Here's where things get interesting. Chinese engineering firms have developed methods to modify RTX 4090 cards to 48GB of VRAM.

They disassemble retail cards, remove factory memory chips, and replace them with double-sided configurations. This uses custom PCBs borrowed from RTX 3090 designs combined with AD102 GPU chips and modified VBIOS firmware.

The process involves soldering twelve additional 2GB GDDR6X chips to the board's back side, creating 48GB total while maintaining the 384-bit bus width.

These modified cards reportedly sell for approximately $2,500 in Chinese markets, about $700 over standard RTX 4090 pricing.

Performance testing shows minimal gaming benefit from doubled capacity – almost no consumer games approach 24GB usage currently.

However, for AI workloads, especially running large language models, the expanded capacity enables significantly larger model sizes. Testing with Ollama running DeepSeek-R1 70B in 4-bit mode showed generation speeds around 18 tokens per second on 48GB modified cards, a workload impossible on standard 24GB configurations.

Reliability concerns center on thermal solutions designed for single-sided memory now cooling twice as many chips. Quality of additional memory chips remains uncertain. Modified VBIOS exists outside official support and could become incompatible with future driver updates.

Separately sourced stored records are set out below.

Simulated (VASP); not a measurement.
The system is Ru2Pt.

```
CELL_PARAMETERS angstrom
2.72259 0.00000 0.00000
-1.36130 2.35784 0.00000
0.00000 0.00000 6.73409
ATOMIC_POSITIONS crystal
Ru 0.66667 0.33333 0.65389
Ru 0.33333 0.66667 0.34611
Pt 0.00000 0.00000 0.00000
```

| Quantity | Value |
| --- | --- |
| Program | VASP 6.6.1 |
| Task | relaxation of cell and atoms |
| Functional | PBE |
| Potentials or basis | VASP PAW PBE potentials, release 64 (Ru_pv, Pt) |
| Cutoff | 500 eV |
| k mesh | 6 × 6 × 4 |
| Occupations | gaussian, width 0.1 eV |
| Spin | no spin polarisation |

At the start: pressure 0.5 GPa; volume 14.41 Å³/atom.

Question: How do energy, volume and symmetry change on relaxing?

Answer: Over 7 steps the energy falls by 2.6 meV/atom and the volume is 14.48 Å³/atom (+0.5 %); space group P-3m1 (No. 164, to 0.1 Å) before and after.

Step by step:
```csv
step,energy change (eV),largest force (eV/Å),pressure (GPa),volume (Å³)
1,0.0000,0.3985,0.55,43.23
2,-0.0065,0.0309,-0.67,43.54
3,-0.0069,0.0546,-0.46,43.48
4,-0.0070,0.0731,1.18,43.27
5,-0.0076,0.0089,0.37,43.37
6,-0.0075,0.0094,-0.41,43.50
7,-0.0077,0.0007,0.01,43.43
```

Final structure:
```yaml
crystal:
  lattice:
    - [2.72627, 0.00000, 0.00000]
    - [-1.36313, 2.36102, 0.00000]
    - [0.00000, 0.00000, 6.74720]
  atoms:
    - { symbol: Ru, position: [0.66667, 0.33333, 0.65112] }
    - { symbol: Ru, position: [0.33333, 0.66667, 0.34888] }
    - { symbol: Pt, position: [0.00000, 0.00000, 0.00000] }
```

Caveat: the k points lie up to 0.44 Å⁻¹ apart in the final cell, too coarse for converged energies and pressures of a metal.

Rumors of 96GB modifications circulate, though concrete evidence remains limited. The technical challenges prove substantially more complex, requiring 4GB memory chips that don't exist in current GDDR6X lineups.

This scene raises questions about NVIDIA's product segmentation strategy. The 24GB configuration exceeds almost all consumer gaming requirements while staying below capacity that would make the card competitive with professional options in AI development.

This positioning appears deliberate to maintain product separation between consumer GeForce cards and professional offerings like the RTX 6000 Ada Generation with 48GB at over $6,000.

How Long Will 24GB Remain Enough

Looking at history, flagship graphics cards typically remain viable for high-quality gaming approximately 4-6 years after launch before memory capacity becomes limiting.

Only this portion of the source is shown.